A review by marilynw
The Yellow Bird Sings by Jennifer Rosner

4.0

The Yellow Bird Sings by Jennifer Rosner
Narrated by Anna Koval

I'm planning to listen to Jennifer Rosner's Once We Were Home but before I do I decided to listen to her earlier book on the same subject, The Yellow Bird Sings. This story deals with the separation of a mother and daughter, twenty five year old Roza and her five year old daughter, Shira. When we meet them, living in a tiny loft in a worn down barn, they have already lost the rest of their family to the violence that was the purging of the Jews in 1941 Poland.

Roza is terrified that she won't be able to protect Shira. She is also exhausted with the constant threat of being found and her daughter being brutalized and killed. She's tried shelter Shira from what really happened to her father, her grandparents, friends and neighbors but when the horror is all around them it seems that they are bound to suffer the same fate as the others. It is especially hard when a parent is trying to keep a five year old quiet, all the time. To squelch all signs of happiness about life from her daughter's existence breaks Roza's heart, a heart that can't take any more breaking.

They are starving and Roza gives Shiva all of her scraps of food, barely staying alive herself. They freeze, they swelter, and they can never make a sound. Plus Roza's body is a bargaining chip to keep them in their hovel, although how long the barn loft can protect them is limited. Eventually Roza has to make the same decision that wartime parents have had to make before and since her time. Give her beloved Shiva, the only reason she still cares to exist, away to those who might be able to hide her and save her.

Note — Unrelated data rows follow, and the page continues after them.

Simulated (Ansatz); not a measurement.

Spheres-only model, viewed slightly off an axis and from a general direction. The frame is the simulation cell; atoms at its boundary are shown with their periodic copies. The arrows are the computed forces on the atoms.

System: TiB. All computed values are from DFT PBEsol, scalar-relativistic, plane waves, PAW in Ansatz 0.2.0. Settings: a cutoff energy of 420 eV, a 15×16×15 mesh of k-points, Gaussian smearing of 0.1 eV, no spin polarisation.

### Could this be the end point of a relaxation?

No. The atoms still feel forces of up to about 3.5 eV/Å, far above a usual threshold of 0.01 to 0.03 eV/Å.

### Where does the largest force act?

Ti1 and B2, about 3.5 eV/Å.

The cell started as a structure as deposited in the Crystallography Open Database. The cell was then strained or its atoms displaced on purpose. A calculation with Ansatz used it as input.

The story is heartbreaking and we see how much so many people suffer but also sacrifice for others. We also see that even once the enemy is conquered, the hoped for saviors are little better. As I've read other historical fiction where parents have sent their children away with no promise of ever seeing them again, I have wondered if I could do the same. What a tragic life that requires giving up that which one loves the most and we get to see all the guilt and regret such a decision can bring. I look forward to listening to Once We Were Home next.